Thanks again, Design Me Pretty, I couldn´t be happier.

To all my dear readers: Welcome to the new and improved Lady in Lima...

Hello, sunshine!

Something magical happens when the sun starts shining in Lima. Most winter days are plagued by this dreary fog that covers the city. Though the temperature usually stays in the mid-60s, the mix of fog and humidity makes for a chilly day. Add in the absence of sun and the days are downright depressing.

It's been months since I have seen the sunshine on a regular basis. A few weeks ago, Lima experienced a small tremor. Alvaro swears that when there is an earthquake, the sun comes out. For as long as he has been telling me this, I have been calling him crazy. Well, don't know you know, we had a tremor and then the sun came out. He calls it science. I say it's a fluke.

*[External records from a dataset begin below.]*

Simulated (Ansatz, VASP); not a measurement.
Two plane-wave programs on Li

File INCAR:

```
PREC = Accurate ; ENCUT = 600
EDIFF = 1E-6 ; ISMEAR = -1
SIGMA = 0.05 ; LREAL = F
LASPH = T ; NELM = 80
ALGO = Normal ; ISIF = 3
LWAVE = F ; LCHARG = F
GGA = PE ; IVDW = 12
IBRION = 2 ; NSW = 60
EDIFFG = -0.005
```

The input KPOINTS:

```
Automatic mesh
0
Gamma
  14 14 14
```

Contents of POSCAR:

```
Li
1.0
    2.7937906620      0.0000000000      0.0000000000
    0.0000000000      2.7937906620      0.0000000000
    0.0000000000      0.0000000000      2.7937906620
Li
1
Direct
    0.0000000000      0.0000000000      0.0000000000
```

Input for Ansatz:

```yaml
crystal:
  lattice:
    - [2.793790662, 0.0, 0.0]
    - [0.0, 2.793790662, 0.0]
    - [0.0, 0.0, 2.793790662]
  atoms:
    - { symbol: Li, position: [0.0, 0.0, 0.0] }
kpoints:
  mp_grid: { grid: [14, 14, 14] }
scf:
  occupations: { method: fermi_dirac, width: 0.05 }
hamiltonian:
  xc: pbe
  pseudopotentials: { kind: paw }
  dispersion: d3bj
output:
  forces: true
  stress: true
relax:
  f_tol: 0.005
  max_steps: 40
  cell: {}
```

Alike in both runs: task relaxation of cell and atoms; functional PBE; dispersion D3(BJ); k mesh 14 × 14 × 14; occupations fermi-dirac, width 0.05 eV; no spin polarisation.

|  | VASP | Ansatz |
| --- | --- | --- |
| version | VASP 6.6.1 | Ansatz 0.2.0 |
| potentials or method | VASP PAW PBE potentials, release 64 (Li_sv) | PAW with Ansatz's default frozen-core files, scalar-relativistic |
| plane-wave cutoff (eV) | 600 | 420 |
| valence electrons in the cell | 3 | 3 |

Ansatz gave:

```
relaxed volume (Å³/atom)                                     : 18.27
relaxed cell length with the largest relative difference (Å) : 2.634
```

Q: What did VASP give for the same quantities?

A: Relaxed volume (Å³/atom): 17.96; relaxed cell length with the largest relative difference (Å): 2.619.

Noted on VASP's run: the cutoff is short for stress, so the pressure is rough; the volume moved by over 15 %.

For the past ten days or so, we've been having pretty consistent sunshine and I noticed something, the sun completely changes my attitude towards Peru. In the morning fog, I might complain about my expat life and dream about how easy it would be to go home to the States. But when the sun comes out around noon, and I am drinking a cold Inka-Kola, I think, "There's no better place than where I am right now." I marvel at the dirt covered mountains and notice palm trees I had long ignored. I am intrigued, not frustrated by Spanish and find my school children endearing, even in their lunacy.

It's astounding what a good dose of Vitamin D can do for the soul. Thanks, Mr. Sun!

A lesson in function

I started crying on the way to school this morning. It wasn't really triggered by anything but what started as a few small tears soon escalated into a full on emotional breakdown. It took ten minutes of consolation for me to even walk into school and the first thing my students asked me was, "Miss, why are your eyes wet?"

During my kids' music class, I called my parents to hear  some reassuring advice. I questioned: Why am I doing this? Why not go back to the States? Am I passionate about this? I'm 23! At this point I won't be in grad school until my (gasp!) mid-late 20s.

My kids came back from music class and the Spanish teacher came into the classroom. She took one look at me and asked, "Are you ok?" I was able to say, "Yeah, I'm fffiiii..." and then the tears came again. I was so surprised at the onslaught of tears that at this point I was half crying, half laughing at my pathetic self. She took me to the bathroom, calmed me down and offered some very motherly advice.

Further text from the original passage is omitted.